Another concept Weststeijn highlights is ‘solastalgia’, a word related to nostalgia, which describes the emotional strain of witnessing one’s environment change or deteriorate. Used by the The Lancet in 2015, it offers a way to grasp the psychological toll of climate change, broadening heritage beyond physical sites to include lived experience and a sense of place (N. Watts et al. Lancet 386, 1861–1914; 2015).

The Getty Villa, a museum in Los Angeles, California, has been threatened by wildfires.Credit: Christina House/Los Angeles Times/Getty
The discussion of alternative conceptions of cultural significance lays the groundwork for a more nuanced exploration of emotive topics, such as adaptive reuse of historic sites, in which places might be altered or repurposed to maintain their relevance and to ensure their survival. At the core of these discussions is the difficult question of which heritage sites should be prioritized for protection as others face imminent loss. “The very concept of heritage is therefore in need of an overhaul, now that the ability to hand it on to subsequent generations can no longer be taken for granted,” Weststeijn writes.
Inspiring climate action
A recurring theme in Weststeijn’s book is that culture and heritage offer a powerful lens through which to understand — and respond to — the climate crisis. As he suggests, there is a profound need for “physical locations to which we can attach the stories we want to tell ourselves”, underscoring the communicative power of heritage sites in shaping public awareness and inspiring climate action.

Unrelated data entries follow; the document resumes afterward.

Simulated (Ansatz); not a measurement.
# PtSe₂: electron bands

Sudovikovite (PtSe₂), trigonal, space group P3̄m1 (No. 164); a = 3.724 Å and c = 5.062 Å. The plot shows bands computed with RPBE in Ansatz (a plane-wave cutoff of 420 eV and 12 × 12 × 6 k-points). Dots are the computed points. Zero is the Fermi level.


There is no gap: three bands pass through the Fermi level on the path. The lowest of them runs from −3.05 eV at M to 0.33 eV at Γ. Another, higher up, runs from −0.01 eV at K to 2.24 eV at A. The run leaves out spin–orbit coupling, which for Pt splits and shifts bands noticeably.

As emotive places, cultural heritage sites provide a sense of continuity and stability in an increasingly volatile world, which makes their loss all the more acute. Although readers outside Europe might find the book’s focus on primarily European sites to be narrow, Weststeijn’s argument that these places function as proverbial canaries in the coal mine is persuasive. Their vulnerability acts as an early warning sign of the wider risks faced by heritage locations globally.